1. Provide a Great Benefit Package
Compared to other professions, most nannies don’t make that much money. For that reason, nannies highly value their employment benefits or perks, as they’re sometimes called. Benefits add to the total cost of nanny care, but they’ll greatly reduce the chance your nanny will leave for another job. They’ll also increase your nanny’s job satisfaction.
In creating a benefit package, consider including paid time off for sick leave, vacation, and holidays. Also consider contributing towards your nanny’s health insurance and commuting costs. Be sure to get the input of your nanny, as she may prefer one employment benefit more than another.
2. Pay On Time, Every Time
Legally, you are required to pay your nanny on a set schedule, such as every week or every two weeks. Paying your nanny on a set schedule is also the right thing to do. Nannies, as with most employees, depend on their paycheck. Don’t put your nanny in a bind by paying her late.
3. Give Raises
Most employees get raises, and your nanny should, too. Your nanny should receive a raise every time she takes on additional duties, such as caring for another child. Your nanny should also receive an annual cost-of-living raise, typically two or three percent.
4. Give a Helpful Feedback
On an average day, parents return home from work and spend only a few minutes discussing things with their nanny before she leaves for home. That daily routine can happen week after week, without the nanny receiving any meaningful feedback about her job performance.
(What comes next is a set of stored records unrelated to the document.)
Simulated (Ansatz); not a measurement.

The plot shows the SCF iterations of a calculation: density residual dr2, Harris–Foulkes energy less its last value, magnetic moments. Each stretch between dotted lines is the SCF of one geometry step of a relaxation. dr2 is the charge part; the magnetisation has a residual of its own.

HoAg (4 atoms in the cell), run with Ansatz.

You should therefore take a few extra minutes every week to give your nanny helpful feedback about her job performance. In addition, set aside an hour each year for an annual review. During the review, give her constructive criticism and remember to thank her for the hard work.
5. Say Thank You
A nanny is tasked with an incredibly important job–ensuring the safety and well-being of your children. Thank her for all her work. You should thank her for small things, such as cleaning after the children’s meals and taking the children to the park. You should also thank her for big things, such as contributing toward the children’s happiness.
6. Respect Her Privacy
A nanny has a life of her own. You can ask her about her day, but you shouldn’t pry into personal details unless the nanny raises them or unless you think her personal life might be hurting her work performance.
7. Have a Fair Nanny Employment Agreement
During the hiring process, ask nanny interview question about what would be in a prospective nanny’s ideal employment agreement. Then, in finalizing employment, work with your nanny to put a fair employment contract in place. It will show that you view your nanny as a professional, and she will be thankful for it.